Jonathan J. Rubinstein will join Bridgewater Associates as co-CEO in May, part of a decadelong management transition.
Mr. Rubinstein will replace Greg Jensen as co-CEO, allowing Mr. Jensen, who also serves as co-chief investment officer, to focus exclusively on investment management, Bridgewater said in a letter to its clients Thursday.
Bridgewater's partnership model pairs a management committee, led by Eileen Murray, the other co-CEO, and Mr. Rubenstein, with a stakeholders committee — “essentially Bridgewater's board of directors” — that Raymond T. Dalio and Craig Mundie oversee as co-executive chairmen, the company's letter stated.
The management committee runs the company, and the stakeholder team has “primary responsibility for assessing the CEOs and management committee.”
Aside from Mr. Jensen's move to concentrate on investment management, Bridgewater's client letter did not outline any other management changes in the top ranks of the firm. Mr. Jensen shares the co-CIO role with Robert Prince and Mr. Dalio.
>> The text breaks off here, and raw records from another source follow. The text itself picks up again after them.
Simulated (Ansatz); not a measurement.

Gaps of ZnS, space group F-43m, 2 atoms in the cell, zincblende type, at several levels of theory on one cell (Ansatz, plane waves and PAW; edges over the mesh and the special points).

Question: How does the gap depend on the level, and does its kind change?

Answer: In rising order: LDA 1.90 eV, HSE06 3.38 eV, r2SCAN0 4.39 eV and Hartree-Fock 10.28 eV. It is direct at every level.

“For a number of years, we have been transitioning from an entrepreneurial firm run by its founder (Mr. Dalio) to an institution run by many people,” the Bridgewater letter stated, noting that beginning in 2010, management responsibilities and equity ownership have been transferred from Mr. Dalio to “the next generation of Bridgewater leaders.”
Bridgewater's management transition likely will be completed over the next four to five years.
Mr. Rubinstein, an electrical engineer and computer scientist by training, is well-known for technology innovations he helped to launch at NeXT, Apple, Palm and Hewlett-Packard. He currently serves in the board of Amazon.com and Qualcomm.
Mr. Rubinstein's appointment is timely as Bridgewater continues to build out the systemized decision-making process used in investment management activities and migrate that technology to business management of the company.
“Jon's track record of building world-class products will be a tremendous boost to the efforts we already have underway,” Bridgewater's letter said.
Bridgewater manages $154 billion in alternative investment strategies for institutional investors.